## Cardinality estimation done right: Index-based join sampling

Cardinality estimation done right: Index-based join sampling Leis et al., *CIDR 2017*

Let’s finish up our brief look at CIDR 2017 with something closer to the core of database systems research – query optimisation. For good background on this topic a great place to start is Selinger’s 1979 classic ‘Access path selection in a relational database management system‘ (System R). One of the trickiest areas in query optimisation is determining the best join strategy, and in the almost 40 years since that System R paper, a lot of work has been done on this problem. If you are joining *n* tables, the number of possible join orders grows with *n!* .

When estimating the potential costs of different join orders, a fundamental input is an estimation of the number of matching tuples in each of the relations to be joined (aka *cardinality estimation*).
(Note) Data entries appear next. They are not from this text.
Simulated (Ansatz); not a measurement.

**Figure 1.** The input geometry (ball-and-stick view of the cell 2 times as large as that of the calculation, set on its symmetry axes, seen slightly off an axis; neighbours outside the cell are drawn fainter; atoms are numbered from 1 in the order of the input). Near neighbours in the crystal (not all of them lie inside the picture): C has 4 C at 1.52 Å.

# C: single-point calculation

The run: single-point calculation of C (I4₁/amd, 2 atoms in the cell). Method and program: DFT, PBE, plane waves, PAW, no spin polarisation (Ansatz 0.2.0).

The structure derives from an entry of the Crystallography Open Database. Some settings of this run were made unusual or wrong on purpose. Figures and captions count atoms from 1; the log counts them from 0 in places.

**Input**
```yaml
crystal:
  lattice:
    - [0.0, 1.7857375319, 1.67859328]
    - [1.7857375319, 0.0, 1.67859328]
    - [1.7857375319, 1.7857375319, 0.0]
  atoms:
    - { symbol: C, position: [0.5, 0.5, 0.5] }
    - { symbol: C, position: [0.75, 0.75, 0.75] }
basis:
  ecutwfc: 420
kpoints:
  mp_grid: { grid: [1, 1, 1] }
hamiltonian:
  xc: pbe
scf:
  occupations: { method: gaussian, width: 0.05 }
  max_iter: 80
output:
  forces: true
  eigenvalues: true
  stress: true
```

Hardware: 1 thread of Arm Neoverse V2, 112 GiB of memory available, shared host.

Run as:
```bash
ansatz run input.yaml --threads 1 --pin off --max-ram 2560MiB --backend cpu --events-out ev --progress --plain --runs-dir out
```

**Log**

Virtually all industrial-strength systems estimate cardinalities by combining some fixed-size, per-attribute summary statistics (histograms) with strong assumptions (uniformity, independency, inclusion, ad hoc constants). In other words, most databases try to approximate an arbitrarily large database in a constant amount of space… For real-world data sets, cardinality estimation errors are large and occur frequently. These errors lead to slow queries and unpredictable performance.

Instead of using histograms to try and guess, for example, how many tuples a relation might have where an alternative approach would be to *sample* a subset of the rows and see how many matches there are in the sampled subset. Sampling has not traditionally been used for two reasons:

- The disk I/O involved in going and fetching sample tuples is too slow, compounded by…
- You need to sample a surprisingly large number of tuples in order to ensure that you’re still left with enough tuples to carry on estimating after joining. Say we’re joining A, B, and C. We want to estimate the cost of joining A and B, and then joining the result with C. We need enough samples remaining after the first join to be able to do a good enough estimation of the join with C. It turns out that with random sampling without replacement, in order to have
*n*expected result tuples after the first join, we need to sample on the order of tuples. The more joins we have, the larger the initial samples need to be….

For *in-memory* databases, the first consideration largely goes away – we can sample reasonable numbers of tuples in a small amount of time (though presumably we always still have some kind of space budget we also have to adhere to). To address the second consideration it would be ideal if the samples we took were somehow more likely to ‘survive’ the joining process, so that a sufficient number of tuples flow through to the next join…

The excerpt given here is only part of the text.